Bringing on the Innovators
Seventy years ago this week a little-known Hungarian patented one of the 20th century’s most successful inventions.
Lazlo Biro, a journalist tired of writing with smudgy wet ink, observed in a Budapest printing shop that printing ink
dried quickly and left no mess. With his brother Georg, Lazlo developed the ballpoint pen that these days can write for
up to five linear miles and, since 1950, has sold in numbers upward of 100 billion worldwide. Sadly for Hungary, the
Biro brothers fled World War II Europe and settled in Argentina, which claims Lazlo as its own and still celebrates his
birthday as Argentinian Inventors Day.
Governments around the world seek to create the conditions that give rise to successful entrepreneurs like Biro, Thomas
Edison, the Wright brothers, Henry Ford, Bill Gates and the countless other achievers whose inventions transform lives
and help drive a country’s economic growth.

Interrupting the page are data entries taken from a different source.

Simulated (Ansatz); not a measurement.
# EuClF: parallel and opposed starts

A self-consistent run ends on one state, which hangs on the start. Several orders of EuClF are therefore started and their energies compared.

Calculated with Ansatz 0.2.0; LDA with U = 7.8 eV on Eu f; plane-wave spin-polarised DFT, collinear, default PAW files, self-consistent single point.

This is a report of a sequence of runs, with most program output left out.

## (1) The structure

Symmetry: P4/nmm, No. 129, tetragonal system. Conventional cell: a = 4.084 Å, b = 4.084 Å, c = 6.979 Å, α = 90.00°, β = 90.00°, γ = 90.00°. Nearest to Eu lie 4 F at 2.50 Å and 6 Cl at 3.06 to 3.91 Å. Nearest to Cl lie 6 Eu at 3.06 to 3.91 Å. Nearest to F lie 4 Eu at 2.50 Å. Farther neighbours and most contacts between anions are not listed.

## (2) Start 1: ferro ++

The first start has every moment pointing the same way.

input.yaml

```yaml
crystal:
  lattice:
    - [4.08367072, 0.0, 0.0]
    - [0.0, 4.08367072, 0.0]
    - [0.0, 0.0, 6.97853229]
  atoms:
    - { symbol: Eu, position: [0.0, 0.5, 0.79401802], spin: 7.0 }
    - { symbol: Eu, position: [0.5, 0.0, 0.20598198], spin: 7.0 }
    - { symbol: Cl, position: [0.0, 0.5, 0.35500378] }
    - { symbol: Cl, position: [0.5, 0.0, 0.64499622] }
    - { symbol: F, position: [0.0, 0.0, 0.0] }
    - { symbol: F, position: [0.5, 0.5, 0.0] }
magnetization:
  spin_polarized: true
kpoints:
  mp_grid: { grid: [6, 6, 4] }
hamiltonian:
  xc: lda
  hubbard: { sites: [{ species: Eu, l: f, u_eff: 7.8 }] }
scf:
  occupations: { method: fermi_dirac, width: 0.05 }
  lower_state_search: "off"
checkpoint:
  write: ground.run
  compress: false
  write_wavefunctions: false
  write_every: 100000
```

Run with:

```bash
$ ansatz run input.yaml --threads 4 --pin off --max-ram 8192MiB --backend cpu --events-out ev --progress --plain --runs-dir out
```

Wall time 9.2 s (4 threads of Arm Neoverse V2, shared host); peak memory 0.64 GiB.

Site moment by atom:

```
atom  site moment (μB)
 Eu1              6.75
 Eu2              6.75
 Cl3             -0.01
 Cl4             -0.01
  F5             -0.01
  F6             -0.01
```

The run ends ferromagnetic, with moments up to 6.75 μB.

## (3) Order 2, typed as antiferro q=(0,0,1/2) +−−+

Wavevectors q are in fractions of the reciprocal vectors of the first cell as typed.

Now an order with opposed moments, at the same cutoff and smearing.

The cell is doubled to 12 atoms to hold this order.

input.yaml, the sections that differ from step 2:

In New Zealand it’s often argued that a significant investment of public funds into knowledge-intensive industries,
science, engineering and higher education will act as a springboard for prosperity. Of course knowledge and information
technology are fundamental to economic progress, and New Zealand plainly needs good scientists and engineers. Likewise
few would dispute the need for publicly funding ‘public good’ research into such things as local soils or methane
emissions.
But there is little evidence that New Zealand is a technological laggard. OECD figures put us in the top group of
countries for IT spending as a proportion of GDP and our provision of computers in schools is among the highest in the
world. We rate well for uptake of new technologies like the internet, and our spending on tertiary education relative to
GDP is higher than all but a handful of OECD countries. Total R spending in Ireland, an outstanding economic performer, is similar to New Zealand’s relative to GDP.
That is not to say all is well on this front: areas crying out for attention include the current dearth of qualified
maths and physics teachers. It may well make sense to invest more public money in this vital area, to enable schools to
reward good teachers with pay that reflects scarce skills and performance.
One thing that is missing from the debate about appropriate levels of government funding for higher education and
science is clarity about the principles for public and private funding, and how we run our institutions. For example,
the interest-free student loans policy has diverted large resources that could be going into teaching and research, yet
vice-chancellors seem cowed into silence about it.
The same need for rigorous analysis applies to government spending on R, where New Zealand’s spend relative to the private sector stacks up well against other OECD countries. It will
doubtless be bumped up further by the new R tax credit (which may, however, just lead many firms to reclassify expenditure). But international evidence shows no
clear correlation between government spending on R and a country’s economic growth rate. As with any form of investment, more is not necessarily better; what matters is
whether the investment is (socially) profitable.
Furthermore, there is ample evidence that when governments do try to pick winners or even clusters of winners, they
often get it embarrassingly wrong. Witness the fate of the Wright brothers after their successful first flight in 1903.
The US federal government, which had earlier given a large grant to a team of top-drawer Smithsonian professors to be
the first to fly, could not accept that a pair of amateur bicycle builders from Ohio had gazumped them. So the Wrights
endured decades of battling US officialdom, and their aeroplane Flyer I spent most of its and their life languishing in
the British Museum.
Those searching for lessons about how to nurture entrepreneurship could well look to Silicon Valley, a standout modern
success story. A good account of it, titled Why Silicon Valley Should not Normalise Relations with Washington, was
written some years back by Cypress Semiconductors chief executive T J Rogers. “I do not want more government in Silicon
Valley”, wrote Rogers. “[Government] extracts 20 percent of the yearly output of Americans in federal taxes, consumes
much of it to run a grotesquely inefficient organization, and then allows us to fight to recover in the form of grants
and subsidies the rest of what we first earned…”
As Rogers concluded, the key factors that knowledge-intensive firms need to prosper are not very different from what
other businesses need: low taxes, because high taxes reduce the expected return on risky projects and curtail
investment; and low regulation, especially employment-related: if governments make it costly to shed workers when
ventures don’t work, they won’t be started in the first place.
Mostly what governments need to do is get out of the way and concentrate on their own core functions, such as providing
public goods (including public good science and infrastructure) and ensuring excellent education. Only in such
environments will the ideas of today’s Wright and Biro brothers emerge and take flight.